A Wilder Life by Celestine Maddy with Abbye Churchill

Artisan, A Division of Workman Publishing Company, Inc.


Every book, no matter what the genre, is always a unique representation of its author and A Wilder Life seems to delve into all the interests of author, Celestine Maddy and reveals a wide and varied landscape of ideas reaching from Growing to Cooking to Self-Reliance and more. The book can seem a bit scattered at times, jumping from one topic to another, but within there are useful nuggets of information and advice that can help you like A Wilder Life no matter where you might live.

A Wilder Life is subdivided into four large sections based upon the seasons of year. Maddy then further divides each section into areas dedicated to Growing, Cooking, Home and Self-Reliance, Beauty and Healing and Wilderness. Each season contains a quick seasonal growing checklist so you can get things growing right away as the seasons change and address yearly issues like mulching, garden repairs and feeding.

You’ll also find information on the propagation of plants, taking cuttings, growing from seed and learn some important vocabulary. The Cooking section cover topics ranging from making your own cheese in the Spring to canning the bounty of your garden in Summer and how to make you own kimchi in Winter.

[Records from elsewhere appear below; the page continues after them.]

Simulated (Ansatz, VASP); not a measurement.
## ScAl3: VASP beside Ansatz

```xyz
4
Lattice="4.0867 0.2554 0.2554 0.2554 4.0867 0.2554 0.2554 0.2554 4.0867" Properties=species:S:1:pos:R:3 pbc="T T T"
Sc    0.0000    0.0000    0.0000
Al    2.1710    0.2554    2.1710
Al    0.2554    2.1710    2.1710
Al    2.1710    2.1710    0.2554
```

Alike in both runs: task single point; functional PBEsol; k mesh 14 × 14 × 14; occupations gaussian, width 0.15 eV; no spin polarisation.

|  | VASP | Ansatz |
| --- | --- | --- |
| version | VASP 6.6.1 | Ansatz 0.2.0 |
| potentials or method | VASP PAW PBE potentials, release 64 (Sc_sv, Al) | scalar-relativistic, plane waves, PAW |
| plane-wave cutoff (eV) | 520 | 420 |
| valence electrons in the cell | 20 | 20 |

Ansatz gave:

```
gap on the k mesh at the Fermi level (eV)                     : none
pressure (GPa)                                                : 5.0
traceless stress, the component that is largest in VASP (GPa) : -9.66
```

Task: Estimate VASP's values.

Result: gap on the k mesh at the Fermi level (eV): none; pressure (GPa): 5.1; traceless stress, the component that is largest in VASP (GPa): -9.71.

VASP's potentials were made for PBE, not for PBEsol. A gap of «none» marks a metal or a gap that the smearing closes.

The photographs and illustration throughout the book are excellent and evocative. They made me want to get outside right away and put some of my new found knowledge — or at least motivation — to use.

I could see myself keeping this book next to my comfy reading chair and revisiting it time and time again as one season moves to another, just as a reminder of what can and should be done as the garden — and the world — move through the calendar year.

The book is focused on those areas of the world that have a clear representation of all four seasons, something sadly lacking here in Southern California. I often joke the both Spring and Fall are only about 2 weeks long. We have the seasons, but they pass in the blink of an eye. Of course, this means that, like most general garden books, I have to pick and choose from the advice and projects given or modify them to be more in line with my Mediterranean climate.

The Beauty and Healing sections touch on a similarly wide variety of topics, including creating your own Seasonal Apothecary using plants from your garden and surrounding wild-lands, the usefulness of meditation, making balms and tincture and more.


Finally, the Wilderness sections teach you some basics about the night sky, hot springs, why leaves change color and a short field guide to butterflies.

A Wilder Life tends to read more like a magazine than a book, which isn’t a complaint, but rather this format provides the ability to dip in and out of the book, consuming bite-sized articles or immediately locating specific information and lends itself more to casual browsing than cover-to-cover reading.

Reading A Wilder Life can bring you a little closer to nature, help you be a little more mindful of the natural world around you and bring home some concrete benefits of living wild — whether you live surrounded by woods or farm land or in the middle of a large urban area, like I do.


I can easily see myself putting this book to use in a variety of ways — improving my seed and cutting propagation skills and knowledge, learning to identify more birds and plants (and help them thrive in my garden), adding some new foods to my kitchen repertoire and simply immersing myself in the wilderness that exists here in my own little plot in the San Fernando Valley of Los Angeles. The wilderness is right there, outside of your door, if you only go looking for it. Once found, A Wilder Life can help you to bring it inside your home, too.

Celestine Maddy is the founder and publisher of Wilder Quarterly. She was named one of Fast Company’s Most Creative People in Business for 2012 and is also a Cannes Lion winner. Before founding Wilder Quarterly, Maddy was the director of emerging media at the global agency StrawberryFrog. She lives in San Francisco, where she is currently VP of marketing at Reddit.